I have grouped data collected at different time steps. Within each time step, there are several registrations of values. Each value may occur one or more times within and among time steps.
df <- data.frame(grp = rep(1:2, each = 8),
time = c(rep(1, 3), rep(2, 2), rep(3, 3)),
val = c(1, 2, 1, 2, 3, 2, 3, 4, 1, 2, 3, 1, 1, 1, 2, 3))
df
# grp time val
# 1 1 1 1
# 2 1 1 2
# 3 1 1 1
# 4 1 2 2
# 5 1 2 3
# 6 1 3 2
# 7 1 3 3
# 8 1 3 4
# 9 2 1 1
# 10 2 1 2
# 11 2 1 3
# 12 2 2 1
# 13 2 2 1
# 14 2 3 1
# 15 2 3 2
# 16 2 3 3
I wish to do some calculations within an expanding time window, i.e. within time step 1, within time 1 and 2 together, within 1, 2, and 3 together, and so on. Within each window, I wish to calculate the number of unique values, the number of values which have occurred more than once, and the proportion of values which have occurred more than once.

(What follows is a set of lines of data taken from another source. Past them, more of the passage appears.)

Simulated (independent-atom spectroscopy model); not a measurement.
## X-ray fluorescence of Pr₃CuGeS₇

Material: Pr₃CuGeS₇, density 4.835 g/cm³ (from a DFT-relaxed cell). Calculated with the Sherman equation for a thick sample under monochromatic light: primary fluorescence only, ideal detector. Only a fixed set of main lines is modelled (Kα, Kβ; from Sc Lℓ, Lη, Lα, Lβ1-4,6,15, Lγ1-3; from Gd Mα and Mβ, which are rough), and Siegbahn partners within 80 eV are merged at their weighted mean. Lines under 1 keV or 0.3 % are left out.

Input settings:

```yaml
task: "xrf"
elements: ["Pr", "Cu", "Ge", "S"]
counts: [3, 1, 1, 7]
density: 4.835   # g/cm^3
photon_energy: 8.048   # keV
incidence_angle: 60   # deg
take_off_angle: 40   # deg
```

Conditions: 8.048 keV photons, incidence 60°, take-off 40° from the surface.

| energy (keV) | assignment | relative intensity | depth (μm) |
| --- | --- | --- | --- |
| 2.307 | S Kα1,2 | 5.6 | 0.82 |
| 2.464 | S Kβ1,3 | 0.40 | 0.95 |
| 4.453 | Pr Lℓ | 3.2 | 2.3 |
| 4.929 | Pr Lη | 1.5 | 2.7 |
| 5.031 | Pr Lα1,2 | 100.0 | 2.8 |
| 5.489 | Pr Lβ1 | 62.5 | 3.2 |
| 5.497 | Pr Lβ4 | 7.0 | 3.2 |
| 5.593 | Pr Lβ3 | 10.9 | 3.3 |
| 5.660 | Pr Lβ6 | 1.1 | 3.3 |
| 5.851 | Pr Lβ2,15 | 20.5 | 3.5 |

For example, in my toy data, in group (grp) 1, in the second time window (time = 1 & 2 together) three unique values (val 1, 2, 3) have been registered (n_val = 3). Two of them (1, 2) occur more than once (n_re = 2), resulting in a "re_rate" of 0.67 (see below).
My data.table code produces the desired result. On a small data set it is slower than my base
attempt, which I believe is fair enough, given some possible overhead in the data.table code. With a larger data set, the data.table
code catches up, but is still slower. I expected (hoped) that the benefits would show up earlier.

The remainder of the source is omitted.